Skyrocketing costs of Vitamin A and E, up 6x for A and to 3X for E, and in some areas even multiples of that, mean dairy farmers will likely have to prioritize which cows receive full supplementation, says Bill Weiss, an Extension dairy specialist with Ohio State University.
The price increases and shortages come as a result of a major fire at a BASF manufacturing facility in Germany in late October and re-tooling of production facilities in China, which is a major U.S. supplier of livestock vitamins. A return to normal production levels isn’t expected until mid-summer.
“Pre-fresh cows should be the highest priority and be maintained at National Research Council (NRC) levels for vitamin A and probably 2,000 international units (IU)/day for vitamin E,” Weiss says. The recommendation for Vitamin A is 50 IU/lb of body weight, so for Jerseys that translates into 50,000 IU/day and for Holsteins, 70,000 IU/day. A pre-fresh period of two to three weeks should be adequate, says Weiss.
He notes that several studies have shown Vitamins A and E reduce mastitis, abortion, retained placentas and metritis. “Substantial amounts of those vitamins are put into colostrum and substantial amounts of those vitamins are metabolized during the process of [birth],” he says.

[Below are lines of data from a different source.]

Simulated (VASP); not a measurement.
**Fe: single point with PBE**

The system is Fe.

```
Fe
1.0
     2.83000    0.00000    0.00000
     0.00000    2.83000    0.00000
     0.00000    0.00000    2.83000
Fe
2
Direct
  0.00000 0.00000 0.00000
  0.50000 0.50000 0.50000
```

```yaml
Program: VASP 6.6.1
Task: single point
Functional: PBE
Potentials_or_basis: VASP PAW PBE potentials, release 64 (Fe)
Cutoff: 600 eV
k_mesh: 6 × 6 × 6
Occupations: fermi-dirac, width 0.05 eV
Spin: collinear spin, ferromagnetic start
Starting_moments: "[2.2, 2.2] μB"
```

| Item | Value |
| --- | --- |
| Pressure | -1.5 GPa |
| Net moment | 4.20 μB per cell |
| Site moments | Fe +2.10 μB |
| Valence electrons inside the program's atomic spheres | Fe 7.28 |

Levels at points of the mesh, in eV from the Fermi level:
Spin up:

Weiss notes that if you do not have a separate pre-fresh group for dry cows, the priority is to supplement at these levels for all dry cows.
“I would try to provide some supplemental Vitamins A and E to all cows, but lactating cows would be the lowest priority,” he says. “These cows consume a lot of feed and the feed is usually better than that fed to dry cows…. If vitamin A becomes scarce, I think you can reduce vitamin A supplementation to about 50% for several months. Likewise, vitamin E supplementation to lactating cows could probably be cut to 50% of NRC in the short term (a few months).”
Vitamin A and E supplementation can also be reduced to about 50% for bred heifers until about 60 days before calving he says.